That approach was still being advocated as late as April, 2017.  An article in the Atlantic hopefully declared: "we are now at an existential moment, where North Korea must be confronted with a fundamental choice: Either it will face crippling global economic sanctions (including a Chinese oil embargo) that could trigger the collapse of the regime, or it will negotiate a verifiable end to its nuclear weapons development program."
But Kim picked what the negotiators believed was an irrational option, perhaps not for the last time.  Even the Obama administration must have guessed that failure was not only possible but likely for they left an epic "by the way" note to the next administration.
When President Barack Obama’s term ended in January, he left a momentous decision to the Trump administration: whether to continue a 30-year, $1 trillion program to remake America’s atomic weapons, as well as its bombers, submarines and land-based missiles. ...

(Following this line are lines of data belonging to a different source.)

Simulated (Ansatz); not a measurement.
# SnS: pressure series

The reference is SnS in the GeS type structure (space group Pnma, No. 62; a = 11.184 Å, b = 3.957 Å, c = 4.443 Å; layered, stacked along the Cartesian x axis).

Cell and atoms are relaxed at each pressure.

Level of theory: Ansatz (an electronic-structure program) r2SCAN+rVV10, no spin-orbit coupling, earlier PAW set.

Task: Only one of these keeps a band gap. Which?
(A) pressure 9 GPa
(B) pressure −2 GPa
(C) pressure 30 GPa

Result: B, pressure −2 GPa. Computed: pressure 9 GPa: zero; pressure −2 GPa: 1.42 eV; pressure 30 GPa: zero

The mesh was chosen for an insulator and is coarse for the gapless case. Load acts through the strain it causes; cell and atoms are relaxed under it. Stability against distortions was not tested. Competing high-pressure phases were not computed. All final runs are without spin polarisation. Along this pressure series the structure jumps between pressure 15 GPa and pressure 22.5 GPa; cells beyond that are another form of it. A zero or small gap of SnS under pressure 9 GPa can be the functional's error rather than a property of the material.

“This is why there is no real five-year plan for the defense budget,” said Representative Adam Smith, Democrat of Washington and a member of the House Armed Services Committee, who has asked whether the United States needs all of the 1,550 nuclear weapons it can deploy under a 2010 treaty with Russia. “No one wants to face these numbers.”
PS you have to refurbish 1,550 weapons under the treaty with the ex-reset partner Russia.  That won't go down well in Washington nor in allied capitals all over the world.